Pakistan's outgoing prime minister, Shehbaz Sharif, and the leader of the opposition will on Thursday meet to pick a caretaker leader to oversee a general election due by November, a government official said.
Sharif and opposition leader Raja Riaz will meet in the afternoon, said the official in the prime minister's office, who declined to be identified pending the announcement of the meeting.
Under the constitution, the two have three days to reach agreement on a caretaker. If they can't, the decision will go to a parliamentary committee, and if it can't, then the Election Commission of Pakistan will decide.
The lower house of parliament was dissolved on Wednesday, three days before the end of its five-year term on August 12.
A general election in the South Asian country of 241 million people should be held in 90 days but it could be delayed for several months because the election commission has to redraw the boundaries of hundreds of constituencies based on new census data.
Any delay could fuel public anger and add to uncertainty in the nuclear-armed country, analysts say.

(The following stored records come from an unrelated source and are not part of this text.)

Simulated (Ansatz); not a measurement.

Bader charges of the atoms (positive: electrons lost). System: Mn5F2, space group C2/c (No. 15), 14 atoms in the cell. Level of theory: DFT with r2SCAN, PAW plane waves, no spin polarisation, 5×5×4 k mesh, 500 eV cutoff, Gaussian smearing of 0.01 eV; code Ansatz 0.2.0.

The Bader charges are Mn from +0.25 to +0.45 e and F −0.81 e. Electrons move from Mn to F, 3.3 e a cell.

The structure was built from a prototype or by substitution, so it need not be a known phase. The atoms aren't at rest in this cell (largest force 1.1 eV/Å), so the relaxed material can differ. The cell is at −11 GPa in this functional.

Sharif led a coalition government of nearly a dozen parties after they voted out his predecessor, Imran Khan, whose party won the last election in 2018, in a no-confidence vote in parliament last year.
The former cricket star has been at the heart of months of political turmoil since he was ousted, raising new worries about stability. He has since been jailed in connection with a graft case and has, as a result, been barred from taking part in an election for five years.